Question

The diameter of a sphere is measured as $1.71cm$ using an instrument with a least count of $0.01cm$. The percentage error in surface area is?

Answer 1

Error in measurement refers to the deviation caused in the measurement from the actual measurement due to various reasons. Least count of a measuring instrument refers to the minimum value, which can be measured by that instrument. Least count of an instrument can also be defined as the error in measurement of that instrument. Percentage error refers to the ratio of least count of a measuring instrument to the measured value of physical quantity, multiplied by hundred.

Complete step by step answer:
When we use a measuring instrument to measure a particular physical quantity, it is quite possible that errors can occur in the measurements taken. These errors can be due to atmospheric conditions as well as personal reasons. Least count of a measuring instrument is the minimum possible value of physical quantity, which can be measured by that instrument. Least count of an instrument is also the least possible error, which can occur while taking measurements using that instrument. Mathematically, a measurement is usually represented as
$x=x'\pm error\Rightarrow x=x'\pm LC$
where
$x$ is the actual value of a physical quantity
$x'$ is the measured value of that physical quantity
$error=LC$, is the least possible error, which is nothing but the least count of the measuring instrument, with which the physical quantity is measured
Let this be expression 1.
Percentage error is an expression of error, in which the error is expressed in percentage. It is defined as the ratio of least count of a measuring instrument to the measured value of physical quantity, multiplied by hundred. Mathematically, percentage error is expressed as
$PE=$ $\dfrac{LC}{x'}\times 100$%
where
$PE$ is the percentage error caused while measuring a physical quantity using a measuring instrument
$LC$ is the least count of measuring instrument
$x'$ is the measured value of physical quantity, measured by the instrument
Let this be equation 2.
Coming to our question, we are given with the measured value of diameter of a sphere to be $1.71cm$, which is measured using an instrument whose least count is equal to $0.01cm$. We are required to determine the percentage error in surface area of the sphere.
We know that surface area of a sphere is given by
$S=4\pi {{r}^{2}}=4\pi {{\left( \dfrac{d}{2} \right)}^{2}}=\pi {{d}^{2}}$
where
$S$ is the surface area of a sphere
$r$ is the radius of the sphere
$d=2r$ is the diameter of the sphere
Let this be equation 3.
In equation 3, it is to be noted that diameter has to be recorded twice using the measuring instrument, to determine the surface area of sphere.
Let this be statement M.
Now, if $PE$ represents the percentage error in the surface area of the measured surface area of the given sphere, then, using equation 2, $PE$ is given by
$PE=2\left( \dfrac{LC}{d'} \right)\times 100$%
where
$PE$ is the percentage error caused while measuring the surface area of sphere using the given measuring instrument
$2$ is the multiplication factor, according to statement M
$d'$ is the measured diameter of the sphere
$LC$ is the least count of the instrument used, using equation 2
Let this be equation 4.

Substituting the given values from the question in equation 4, we have
$PE=2\left( \dfrac{LC}{d'} \right)\times 100$%$\Rightarrow PE=2\times \dfrac{0.01cm}{1.71cm}\times 100$%$=1.169$%
Let this be equation 5.

Therefore, from equation 5, we can conclude that the percentage error in surface area of the given sphere, when measured using the given instrument is equal to $1.169$%.

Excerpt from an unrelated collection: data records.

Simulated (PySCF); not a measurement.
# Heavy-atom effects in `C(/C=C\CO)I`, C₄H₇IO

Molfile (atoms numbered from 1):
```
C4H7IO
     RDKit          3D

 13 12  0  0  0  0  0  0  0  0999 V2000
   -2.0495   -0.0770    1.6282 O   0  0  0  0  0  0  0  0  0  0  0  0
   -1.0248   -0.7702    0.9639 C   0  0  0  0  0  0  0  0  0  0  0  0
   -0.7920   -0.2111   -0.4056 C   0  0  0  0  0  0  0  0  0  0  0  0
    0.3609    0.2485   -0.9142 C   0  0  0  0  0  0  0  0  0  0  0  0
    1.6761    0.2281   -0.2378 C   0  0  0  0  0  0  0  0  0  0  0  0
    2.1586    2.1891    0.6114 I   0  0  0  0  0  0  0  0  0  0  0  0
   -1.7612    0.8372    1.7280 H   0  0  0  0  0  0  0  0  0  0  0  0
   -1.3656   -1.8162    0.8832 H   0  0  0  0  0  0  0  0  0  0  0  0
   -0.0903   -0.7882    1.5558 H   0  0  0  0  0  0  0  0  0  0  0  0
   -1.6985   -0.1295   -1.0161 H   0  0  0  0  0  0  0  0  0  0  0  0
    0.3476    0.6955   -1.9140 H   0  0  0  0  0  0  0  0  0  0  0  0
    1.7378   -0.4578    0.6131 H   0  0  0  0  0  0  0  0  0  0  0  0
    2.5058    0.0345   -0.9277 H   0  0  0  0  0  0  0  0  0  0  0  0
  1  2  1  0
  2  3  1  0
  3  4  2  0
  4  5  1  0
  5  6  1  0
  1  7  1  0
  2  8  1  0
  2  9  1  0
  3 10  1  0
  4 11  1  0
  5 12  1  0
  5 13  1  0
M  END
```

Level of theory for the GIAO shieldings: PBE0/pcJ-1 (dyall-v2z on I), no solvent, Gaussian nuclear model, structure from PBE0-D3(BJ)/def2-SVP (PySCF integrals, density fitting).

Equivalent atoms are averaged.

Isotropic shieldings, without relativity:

Note: Students need not get confused about the multiplication by two, done in equation 4. Here, change in surface area is determined with the help of change in diameter of the sphere, measured by the given instrument. From equation 3, it is clear that diameter has to be measured twice, to determine the surface area of the sphere. It is these two measurements, which comes in the form of a multiplication factor of two, in equation 4, while determining the percentage error in surface area of the sphere.